A blog formerly known as Bookishness / By Charles Matthews

"Dazzled by so many and such marvelous inventions, the people of Macondo ... became indignant over the living images that the prosperous merchant Bruno Crespi projected in the theater with the lion-head ticket windows, for a character who had died and was buried in one film and for whose misfortune tears had been shed would reappear alive and transformed into an Arab in the next one. The audience, who had paid two cents apiece to share the difficulties of the actors, would not tolerate that outlandish fraud and they broke up the seats. The mayor, at the urging of Bruno Crespi, explained in a proclamation that the cinema was a machine of illusions that did not merit the emotional outbursts of the audience. With that discouraging explanation many ... decided not to return to the movies, considering that they already had too many troubles of their own to weep over the acted-out misfortunes of imaginary beings."
--Gabriel García Márquez, One Hundred Years of Solitude

Thursday, December 3, 2009

The Proust Project, Day 16

Where this began
Day 15


Swann's Way (translated by Lydia Davis), pp. 206-220.

The social satire continues with a delicious analysis of the manners and mannerisms of the Verdurins and their circle, including Dr. Cottard, whose social insecurity is such that he tries to greet every statement or question with an "ironic smile that removed all impropriety from his attitude in advance, since he was proving that if the attitude was not a fashionable one he was well aware of it and that if he had adopted it, it was as a joke." Even when invited to a performance by Sarah Bernhardt, Cottard is so unwilling to express an unfashionable opinion that "he entered the box with a smile that was waiting to become more pronounced or to disappear as soon as some authoritative person informed him as to the quality of the entertainment."

Cottard is the perfect foil for Swann, who is at ease in any social situation, "so that toward people of a social circle inferior to his, like the Verdurins and their friends, he instinctively displayed a marked attention, permitted himself to make advances." He asks to be introduced to everyone, including those to whom the Verdurins condescend, sometimes unwarrantedly, such as "Saniette, whose shyness, simplicity, and good nature had lost him all the esteem he had won by his skill as an archivist, his substantial fortune, and the distinguished family he came from."

But Proust also allows us to see what Swann has in common with Cottard, namely a sense that he has been hollowed out by his attempts to adapt to society's expectations. In Swann's case,
He had for so long given up directing his life toward an ideal goal and limited it to the pursuit of everyday satisfactions that ... since his mind no longer entertained any lofty ideas, he had ceased to believe in their reality, though without being able to deny it altogether.
As a result, "in his conversation he endeavored never to express with any warmth a personal opinion about things." Or else, very much like Cottard, "give[s] his remarks an ironic tone, as if he did not entirely subscribe to what he was saying."

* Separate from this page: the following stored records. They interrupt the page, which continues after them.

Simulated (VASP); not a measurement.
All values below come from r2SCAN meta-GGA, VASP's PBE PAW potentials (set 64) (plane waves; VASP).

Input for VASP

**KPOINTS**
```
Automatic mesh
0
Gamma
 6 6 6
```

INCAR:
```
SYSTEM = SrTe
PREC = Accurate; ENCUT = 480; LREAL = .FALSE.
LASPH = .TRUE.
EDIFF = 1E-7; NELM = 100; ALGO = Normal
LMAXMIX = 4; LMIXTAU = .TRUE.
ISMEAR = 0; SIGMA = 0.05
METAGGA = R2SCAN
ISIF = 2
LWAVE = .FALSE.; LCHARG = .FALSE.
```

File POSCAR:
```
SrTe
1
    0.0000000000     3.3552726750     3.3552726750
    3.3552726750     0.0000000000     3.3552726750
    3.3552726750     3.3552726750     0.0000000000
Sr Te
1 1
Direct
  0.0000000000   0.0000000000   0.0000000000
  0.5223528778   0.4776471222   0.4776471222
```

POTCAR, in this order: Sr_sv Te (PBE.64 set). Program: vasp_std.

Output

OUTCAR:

But there is one thing that opened "in Swann the possibility of a sort of rejuvenation": the "delicious sensation" provoked in him by a piece of music he hears at a soiree. It rouses in him "the presence of one of those invisible realities in which he had ceased to believe and to which, as if the music had had a sort of sympathetic influence on the moral dryness from which he suffered, he felt in himself once again the desire and almost the strength to devote his life."

He has been unable to find out what the piece of music is or who composed it until he hears it again at the Verdurins': "it was the andante from the Sonata for Piano and Violin by Vinteuil."